Wednesday, December 26, 2007

Juno

Three cheers for Juno, quite possibly the best movie I've seen all of 2007. You're going to ask me the typical question, "What's it about?" Glad you asked...

It's about a 16 year old, named Juno (Ellen Page), dealing with pregnancy. Gulp ______________. There, that long underscore is there to stomach that heavy statement stated prior. Ironically I'd consider the flick a comedy. I don't know how the now Minnesota native writer, Diablo Cody, did it, but she pulled it off brilliantly. Polarity between the vulgarities of the situation and the brutal honesty that Juno had to face forced a strange, comedic tension that left me continuously sitting forward in my chair.

Before I go into how Cody masterfully orchestrated such an interesting comedy I want to lay the artistic foundation of the movie. Now I will say that Cody's multiple references to places in Minnesota (Ridgedale, St. Cloud, etc. and even Minnesota license plates) really created a slight bias of enjoyment. As an art form, though, I enjoyed how Cody and director, Jason Reitman, created the setting. It seemed as each trimester was a different season that Juno was experiencing. It started in the fall where life was a noticeable change to the cold. Enter the second trimester of winter where relationships with the ones you think were congruently fluid in the beginning turned to a frail icicle awaiting just the slightest nudge from the frigid wind that’s anticipating how to destroy everything. Like most movies, though, there has to be new life and healing that the spring season/third trimester graciously bore.

On to the comic polarity...
The diction is innocently vulgar, much like the Minnesota nice dialect is came primarily from Juno and her boy next door buddy that got her pregnant (Michael Cerra). Mix that with some bluntness from her father (J.K. Simmons) and you got yourself some things to laugh about.
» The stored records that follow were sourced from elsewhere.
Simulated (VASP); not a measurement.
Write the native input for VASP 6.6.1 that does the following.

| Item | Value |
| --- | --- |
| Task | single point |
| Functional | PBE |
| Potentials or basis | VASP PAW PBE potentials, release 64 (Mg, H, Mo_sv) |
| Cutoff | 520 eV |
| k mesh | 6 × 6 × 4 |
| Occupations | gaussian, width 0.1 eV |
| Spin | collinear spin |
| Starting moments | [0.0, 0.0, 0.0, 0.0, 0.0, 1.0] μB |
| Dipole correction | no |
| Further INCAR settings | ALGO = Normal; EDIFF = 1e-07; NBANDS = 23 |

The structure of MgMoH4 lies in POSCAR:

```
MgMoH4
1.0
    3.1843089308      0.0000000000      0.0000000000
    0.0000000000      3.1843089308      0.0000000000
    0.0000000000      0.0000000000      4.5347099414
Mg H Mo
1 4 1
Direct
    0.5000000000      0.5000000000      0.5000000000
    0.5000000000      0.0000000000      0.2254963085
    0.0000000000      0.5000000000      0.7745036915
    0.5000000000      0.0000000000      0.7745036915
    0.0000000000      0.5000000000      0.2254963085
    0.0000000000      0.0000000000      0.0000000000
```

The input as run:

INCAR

The second aspect deals honestly about the ills (as Juno's step mom questioned, "You barfed that blue slushy in my urn that I bought out in Stillwater?"), repercussions of teenage pregnancy walking down the hall as if she's swimming upstream as a sea of acne clad good for nothing youth gawk at the site of the growth coming from her midsection, and the beauty of giving life—which almost put this grown man to shed perspirations from his hazel eyes.

Look it up. Sometimes its fun and troublesome playing with two magnets that are flipped so they can't ever connect. Life bears is own pain and tears at times. Maybe with a dash of humor and honesty we can understand that there's life and rest beyond bitter circumstances. I know Juno did.